Reader comment on item: Dhimmitude in Practice
in response to reader comment: I admit it

Submitted by Fred Baehr (United States), Nov 7, 2010 at 14:25

Dr. Hamid makes excellent points and very frankly. I just want to thank him for adding another voice for reform to this important and I hope growing conversation. The most usual response I get when making some of the same points is a statement of equivalent guilt citing Christian or Western depredation upon Muslims, the most common being, "what about the Crusades?" Exactly, what about them? Well they took place almost a thousand years ago after 400 years of Muslim conquest of theretofore Christian (and Animist) lands. I can't think of one event from that long gone time that directly affects modern reality, and I am a history buff. Referencing the Crusades as a reason for violence now is just absurd yet both the jihadis and their liberal apologists bring them up as though they had lost sons and daughters in the fight. In fact, few people on earth can trace their personal lineage to any individual involved, the theory of nationalism had yet to even develop, and not one country in the world today existed at the time. There was no France or Germany or Russia or Iran or Saudi Arabia or Ottoman Empire or England and certainly no United States at the time.

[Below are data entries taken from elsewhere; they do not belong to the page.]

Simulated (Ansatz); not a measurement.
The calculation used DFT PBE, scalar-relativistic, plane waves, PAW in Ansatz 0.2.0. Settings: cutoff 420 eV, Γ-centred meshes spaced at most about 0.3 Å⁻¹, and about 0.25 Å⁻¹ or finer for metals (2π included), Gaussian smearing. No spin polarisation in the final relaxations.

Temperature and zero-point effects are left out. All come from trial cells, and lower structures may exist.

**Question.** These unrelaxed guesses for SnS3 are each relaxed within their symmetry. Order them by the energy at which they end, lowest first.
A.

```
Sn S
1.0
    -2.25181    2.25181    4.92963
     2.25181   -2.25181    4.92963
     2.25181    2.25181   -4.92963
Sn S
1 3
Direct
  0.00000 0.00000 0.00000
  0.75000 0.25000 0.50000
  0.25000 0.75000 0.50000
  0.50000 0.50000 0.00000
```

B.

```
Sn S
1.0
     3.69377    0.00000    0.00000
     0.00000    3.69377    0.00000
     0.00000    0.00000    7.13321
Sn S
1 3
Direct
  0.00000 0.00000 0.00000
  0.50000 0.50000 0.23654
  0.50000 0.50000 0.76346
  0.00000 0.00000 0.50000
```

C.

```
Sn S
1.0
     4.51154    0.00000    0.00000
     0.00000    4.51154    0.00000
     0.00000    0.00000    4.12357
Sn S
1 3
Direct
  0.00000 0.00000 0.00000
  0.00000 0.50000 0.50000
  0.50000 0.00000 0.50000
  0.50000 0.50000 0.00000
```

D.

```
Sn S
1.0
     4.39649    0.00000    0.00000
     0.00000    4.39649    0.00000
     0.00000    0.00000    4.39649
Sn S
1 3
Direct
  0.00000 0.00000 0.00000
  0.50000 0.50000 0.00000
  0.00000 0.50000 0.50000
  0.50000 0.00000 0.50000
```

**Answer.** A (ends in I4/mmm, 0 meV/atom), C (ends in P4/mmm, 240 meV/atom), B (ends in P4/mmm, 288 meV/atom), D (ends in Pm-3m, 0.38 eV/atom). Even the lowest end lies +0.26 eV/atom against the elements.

But one faces a kind of religious mysticism when encountering the minds of committed liberals on questions having to do with the comparative validity of religions. They insist that all faiths are equally valid and that there is no way to escape one's own racist paradigm as to such questions, therefore to ask such questions is inherently racist. The truly committed will also inform you that as a matter of fact there are in fact no facts,but merely narratives and other discourse, all of course of equal invalidity. Of course the narrative of power is more invalid than the many suppressed narratives of oppressed, so the progressive thing to do is validate those narratives as a way of further invalidating the narratives of power, thus distancing ourselves from the oppressors. It is obvious though that to bring up examples of bad behavior from within the narratives of the oppressed is racist (or colonialist if you are talking with a Marxist), and cannot be allowed to sully an enlightened debate, which leaves very little room for debate, enlightened or otherwise.

I hope I find more honest opinion like Dr. Hamid's and Dr. M.Z. Jasser of AIFD. I hope they might become the new voice for positive change in Islam. I wish our government would recognize such views as the real voices of Muslim moderation and, dare we say, modernization?